In the following protocol we let \(\rho _1 = (m/k + \beta ) |L|^{-1}\), \(\rho _2 = (n/k + \beta ) |L|^{-1}\) and \(\rho _3 = (3\lambda + \beta ) |L|^{-1}\) be the three rates used (Fig. 2).

Fig. 2.
figure 2

RS-encoded IOP for R1CS. We fix a linear order on \(H_0, H_1, H_2\) and assume \({{}\widetilde{A}}_i \in \mathbb {F}_q^{H_0 \times H_2}, \; {{}\widetilde{I}}_m \in \mathbb {F}_q^{H_0 \times H_1}\). Note the first two steps can be precomputed knowing the input size, and that \(\textbf{v}_0, \textbf{v}_2\) are sent directly, i.e. without providing oracle access

Theorem 3

Protocol 2 is an RS-encoded IOP for the relation \(\mathcal {R}_{ \textsf{R1CS} }\) which, using Aurora’s lincheck and rowcheck, achieves the following parameters

figure b

Observe this means can take \(|L| \cdot \rho \approx \max (2m/k, 2n/k, 3\lambda ) + 2 \beta \) for a fixed rate \(\rho \approx 1/8\).

5 Comparisons

In this section we compare our construction with [AHIV17, BCR+19, GSV21, BFH+20] when proving satisfiability of an R1CS over \(\mathbb {F}_2\). In all cases we assume [BCS16] is used to compile IOP into NIZK. Our focus will be on the proof size, which we compute through a parameter optimiser, available at [Git21], based on [lib20], the open source implementation of Aurora and R1CS-Ligero. We also consider prover efficiency, which we only estimate theoretically. Regarding verifier time instead we do not expect significant improvements or overhead, as asymptotic costs are the same with roughly the same constants.

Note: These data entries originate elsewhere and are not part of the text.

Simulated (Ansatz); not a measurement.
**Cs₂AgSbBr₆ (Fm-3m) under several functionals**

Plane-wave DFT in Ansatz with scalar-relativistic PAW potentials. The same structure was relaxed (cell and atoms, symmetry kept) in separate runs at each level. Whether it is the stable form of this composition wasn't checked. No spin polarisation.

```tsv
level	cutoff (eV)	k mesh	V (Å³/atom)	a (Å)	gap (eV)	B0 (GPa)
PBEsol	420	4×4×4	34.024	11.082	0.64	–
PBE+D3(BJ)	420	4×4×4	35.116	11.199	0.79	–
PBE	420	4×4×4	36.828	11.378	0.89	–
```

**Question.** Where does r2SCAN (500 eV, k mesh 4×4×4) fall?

Aurora - Proof Size: Compiling Aurora [BCR+19] to a NIZK, proof size is dominated by the replies to oracle queries. Calling |L| the block length of the Reed Solomon code in use, each of these replies requires \(O(\log ^2|L|)\) hash values. As we use Reed Solomon codewords that encode vectors k times smaller w.r.t. Aurora with naïve embedding, the block length in our work is roughly k times smaller. We therefore estimate the proof size to be reduced by a term \(O(\log k \log |L|)\). Concrete proof sizes are shown in Fig. 3 where results on the left are obtained using proven soundness bounds, while on the right optimistic (but not proven) bounds are used, see the full version for more details. The improvement factor for \(2^{20}\) constraints with a \((48, 192)_2\)-RMFE and 128 security bits amounts in the first case to 1.65, in the second case to 1.31.

Fig. 3.
figure 3

Argument Size w.r.t. the number of constraints for 128 security bit for: Aurora with proven soundness bounds (up, left) and with optimistic bounds (up, right), Ligero/BooLigero with interactive repetitions and smaller fields (down, left) and Ligero++ (down, right). Our work uses a \((48, 192)_2\)-RMFE in the first two cases, and a \((48, 160)_2\)-RMFE for the others.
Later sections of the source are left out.